However, the strategy of moderation during these years had negative political consequences for the Chavistas’ progressive goals. It strengthened the position of the movement’s conservative wing led by Luis Miquilena, who ended up defecting and accusing Chávez of violent repression in order to justify the abortive April 2002 coup.
Other strategies to ensure economic stability involved tacit or unpublicized agreements with an allegedly progressive or productive fraction of the business class, and in some cases with the main business organization, FEDECAMARAS. After FEDECAMARAS spearheaded a two-month general strike in 2002–03 (seven months after it led the April coup), Chávez announced that his government would extend preferential treatment to businesspeople who had refused to participate in the lockout. This policy gave rise to a group of emerging businesspeople who grouped in parallel organizations and maintained friendly relations with the government.
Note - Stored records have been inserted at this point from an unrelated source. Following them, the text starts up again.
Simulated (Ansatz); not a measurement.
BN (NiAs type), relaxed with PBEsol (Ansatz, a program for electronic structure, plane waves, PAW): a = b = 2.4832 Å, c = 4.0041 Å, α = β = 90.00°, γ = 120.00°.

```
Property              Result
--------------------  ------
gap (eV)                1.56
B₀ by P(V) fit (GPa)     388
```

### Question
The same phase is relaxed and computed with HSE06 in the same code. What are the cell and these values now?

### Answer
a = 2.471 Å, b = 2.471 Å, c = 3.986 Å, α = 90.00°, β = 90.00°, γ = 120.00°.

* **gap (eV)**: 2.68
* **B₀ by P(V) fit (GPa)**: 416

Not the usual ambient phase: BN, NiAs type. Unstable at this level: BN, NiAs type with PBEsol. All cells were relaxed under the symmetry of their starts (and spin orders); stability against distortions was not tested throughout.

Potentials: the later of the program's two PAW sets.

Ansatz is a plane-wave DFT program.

While politically useful given FEDECAMARAS’ extremely hostile stance, the alliance with the emerging dissident business sector has had dubious economic effects. The 2009 financial crisis, for instance, implicated a group of capitalists that had collaborated with the government during and after the general strike (the Chávez government responded by arresting them and expropriating several of their banks).
Chavista activist Felipe Rangel of Puerto La Cruz commented to me: “When push comes to shove and the opposition is on the verge of returning to power, the so-called ‘progressive’ bourgeoisie will be the first to close ranks with the enemies of the revolution.” Indeed, one of the most prominent members of the emerging pro-Chavista business group, Alberto Cudemus, who controls much of the pork industry as a result of state contracts, has increasingly criticized the government’s policies as a “throwback” to the pre-neoliberal era of state interventionism. Maduro, for his part, has harshly criticized Cudemus’ statements.
In another example of the convergence of economic interests both old and new, several leftist think tanks have found currency fraud to the tune of $20 billion that involves traditional and emerging business interests alike, in addition to multinational capital.
While Chávez spoke of a “strategic alliance” with so-called productive businesspeople, neither Chávez nor Maduro, who uses the same language, that term implies trust between both parties and common long-term goals. What is really at stake is a “tactical alliance” with the more limited objective of guaranteeing economic and political stability in the face of disruptions generated by an aggressive opposition.
For example, when the government met with representatives of FEDECAMARAS as part of a “peace dialogue” proposed by Maduro, the objective was to counter the guarimba violence. The political opposition turned down the dialogue offer.
Now the objective is to find solutions to the problems of inflation, scarcity, and the contraband of subsidized goods. Although many factors — including declining oil revenue — underlay these predicaments, part of the problem is what Maduro calls the “economic war” waged by members of the private sector. Throughout the period of Chavista rule, there has been ample evidence of business-induced, politically motivated scarcity of basic commodities.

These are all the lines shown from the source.